Two causes of action, often pleaded together, doing slightly different work.
Modern immigration delay litigation almost always pleads two parallel causes of action: a writ of mandamus under 28 U.S.C. § 1361 and an APA unreasonable-delay claim under 5 U.S.C. § 706(1). The two are related but not identical. Understanding the differences — and why the most effective complaints plead both — is one of the defining skills of immigration mandamus practice.
The federal mandamus statute confers original jurisdiction on district courts to compel any federal officer, employee, or agency to perform a duty owed to the plaintiff. The traditional elements are (1) a clear and indisputable right to relief, (2) a non-discretionary duty on the part of the agency, and (3) no other adequate remedy. The framework is rooted in centuries of common law mandamus practice and has been refined through decades of federal court application.
The Administrative Procedure Act authorizes a reviewing court to compel agency action unlawfully withheld or unreasonably delayed. Section 706(1) is the operative authority for most immigration delay litigation. It works alongside § 555(b), which requires every federal agency to conclude pending matters within a reasonable time. The APA framework is broader and more flexible than mandamus and is the typical source of TRAC-factor analysis.
Every immigration delay complaint I file pleads both mandamus and APA delay as separate counts. The factual section is the same — the application's history, the delay, the prejudice. The legal sections differ in framework: mandamus emphasizes the clear right and non-discretionary duty; APA emphasizes the unreasonable delay and the TRAC factor analysis.
The complaint requests relief in the alternative: an order under § 1361 directing the agency to perform the duty, or an order under § 706(1) compelling the agency action unlawfully withheld or unreasonably delayed. Both forms of relief have the same practical effect — adjudication of the underlying application — but pleading them both preserves the strongest available argument at every stage.

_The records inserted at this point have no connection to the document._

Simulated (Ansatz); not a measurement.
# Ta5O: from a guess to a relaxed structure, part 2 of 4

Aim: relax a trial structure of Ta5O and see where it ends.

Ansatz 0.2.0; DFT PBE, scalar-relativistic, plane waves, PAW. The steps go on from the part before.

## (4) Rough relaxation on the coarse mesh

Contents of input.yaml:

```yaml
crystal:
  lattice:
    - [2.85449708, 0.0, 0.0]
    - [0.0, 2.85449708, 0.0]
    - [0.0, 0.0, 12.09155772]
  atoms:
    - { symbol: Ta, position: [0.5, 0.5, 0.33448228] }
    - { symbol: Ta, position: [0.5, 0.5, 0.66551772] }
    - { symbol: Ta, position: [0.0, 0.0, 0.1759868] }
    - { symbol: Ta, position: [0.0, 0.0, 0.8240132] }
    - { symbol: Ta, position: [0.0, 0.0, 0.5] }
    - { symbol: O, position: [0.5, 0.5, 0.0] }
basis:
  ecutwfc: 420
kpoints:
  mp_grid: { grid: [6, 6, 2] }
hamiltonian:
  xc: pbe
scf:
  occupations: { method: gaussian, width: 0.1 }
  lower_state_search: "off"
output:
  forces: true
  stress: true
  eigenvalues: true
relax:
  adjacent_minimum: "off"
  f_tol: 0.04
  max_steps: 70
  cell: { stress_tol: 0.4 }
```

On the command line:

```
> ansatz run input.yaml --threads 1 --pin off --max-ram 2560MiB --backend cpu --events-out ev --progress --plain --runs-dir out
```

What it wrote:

The Supreme Court held that certain agency decisions are presumptively committed to agency discretion in a way that forecloses APA review. The decision specifically addressed enforcement-priority decisions and has been read narrowly in subsequent cases. For immigration delay claims, Heckler v. Chaney rarely forecloses relief because the duty to adjudicate is consistently held non-discretionary even where the merits decision is discretionary. But the doctrine is worth pleading around defensively.
TRAC was decided as an APA delay case under § 706(1), but the six-factor framework has been imported into mandamus analysis as well. Federal courts apply the same TRAC factors whether the case is pleaded as mandamus, APA delay, or both. The framework is now universal in immigration delay practice.
The Supreme Court clarified that § 706(1) relief is available only where the plaintiff identifies a discrete agency action that the agency is required to take. In the immigration context, the discrete action is the adjudication of the application — clearly identifiable and clearly required by the agency's own regulations and forms. Norton is occasionally cited by the government to challenge delay claims, but it does not apply to ordinary immigration adjudication cases.
The two frameworks usually produce the same result, but in some cases the differences are dispositive.
Consular decisions on the merits are shielded from judicial review by the doctrine of consular non-reviewability. The doctrine is rooted in mandamus-era jurisprudence and tends to be argued more easily under § 1361 than under the APA. Many consular delay cases plead primarily under the APA for this reason.
FBI name-check delays are sometimes harder to plead as APA cases because the FBI's name-check function is committed to executive discretion in security determinations. Mandamus may be the cleaner framework where the FBI is a defendant, focused on the FBI's procedural duty to complete a check rather than on a substantive delay claim.
Cases involving genuinely discretionary adjudication — like humanitarian parole — are sometimes harder to plead under mandamus because the discretion is structural. APA delay claims under § 555(b) can still address the agency's failure to act in any direction within a reasonable time, even on discretionary applications.
The cleanest strategy is to plead both causes of action, develop the TRAC analysis the same way for both, and request relief in the alternative. At dispositive motion practice, the framework that produces the better immediate result controls; on appeal, the framework with the more favorable circuit precedent controls. There is no good reason to limit the complaint to a single cause of action.
Every immigration delay complaint I file is structured this way. The U.S. Attorney's Office sometimes addresses the mandamus and APA claims together; sometimes separately. Either way, the factual record and the TRAC analysis carry the case.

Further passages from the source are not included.